Sony bowls a fast one with 'made for TV' cricket

Ever thought of making an eminent cricketer dance with a click of a computer mouse or a phone call? Chucking them in and out of a one-day cricket match as and when one wished if he's messing up on the field. That's precisely what Sony Entertainment Television has promised to cricket buffs while announcing its entry into what CEO Kunal Dasgupta termed a new genre of television programming with cricket as its centrepiece.


Close on the heels of Zee Telefilms announcing its entry into reality television with POW, Sony is brewing its own unique version of reality television centred around cricket, whose driving force would be a great level of interactivity with the viewing public.


Something akin to the rolling substitutions in hockey, here the public would be able to decide who should be on and off the field during timeouts seems to be the general drift of what is being conceptualised.

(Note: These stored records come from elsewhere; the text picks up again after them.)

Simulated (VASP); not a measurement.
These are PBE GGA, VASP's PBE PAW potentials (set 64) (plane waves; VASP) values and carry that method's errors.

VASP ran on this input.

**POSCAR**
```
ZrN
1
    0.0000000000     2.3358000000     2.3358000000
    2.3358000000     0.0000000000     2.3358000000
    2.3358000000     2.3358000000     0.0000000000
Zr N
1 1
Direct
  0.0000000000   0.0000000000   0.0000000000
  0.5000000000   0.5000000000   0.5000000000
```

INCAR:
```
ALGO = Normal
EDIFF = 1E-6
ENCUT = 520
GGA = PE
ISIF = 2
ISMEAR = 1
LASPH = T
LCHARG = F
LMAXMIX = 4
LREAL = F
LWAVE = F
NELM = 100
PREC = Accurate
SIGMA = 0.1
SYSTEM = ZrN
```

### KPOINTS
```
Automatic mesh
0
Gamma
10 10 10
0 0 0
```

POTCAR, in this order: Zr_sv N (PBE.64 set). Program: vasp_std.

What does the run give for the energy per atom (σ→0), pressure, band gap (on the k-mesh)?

Bidding to dispel media talk that Sony was planning a new version of masala cricket a la Kerry Packer in the early eighties, Dasgupta said the matches would be held only during the off season. There was no question of taking on any national cricket boards by putting together rebel teams, Dasgupta said. He, however evinced the hope that the endeavour will "generate unparalleled entertainment for the cricket loving public so that the cricket establishment will recognise Sony's innovation and contribution to the game.


The programme is to be aired over a 10-15 day period per season over three seasons in a year live on MAX. It is aiming for a nationwide audience and says it is hopeful people would participate in this made for television cricket game. According to Dasgupta, they were working with a group of associates to develop an innovative, transparent "made for television" cricket format using the latest available technology. Subject to their availability, Sony was planning to rope in the best national and international cricketers, Dasgupta said.


Dasgupta was unable to provide details of the format, who were the players who had signed on, or even when it would take off other than saying that it would be sometime in April or May.


A problem Sony will have to get around is the problem of uplinking. Sony has no uplinking facility in India but uplinks from Singapore. For the live feel of viewer interactivity this will have to be addressed. Anand Desai, senior vice-president corporate development, who is responsible for the show, admitted as much and said they were working on it. Desai, however, gave a categorical assurance that the programme would be real time live.


Referring to the interactive element of the game, Dasgupta said one of the top cricket portals would be hosting details on the match through which viewers could participate. Dasgupta admitted that Sony was entering uncharted territory with this effort but said it was worth a shot anyway.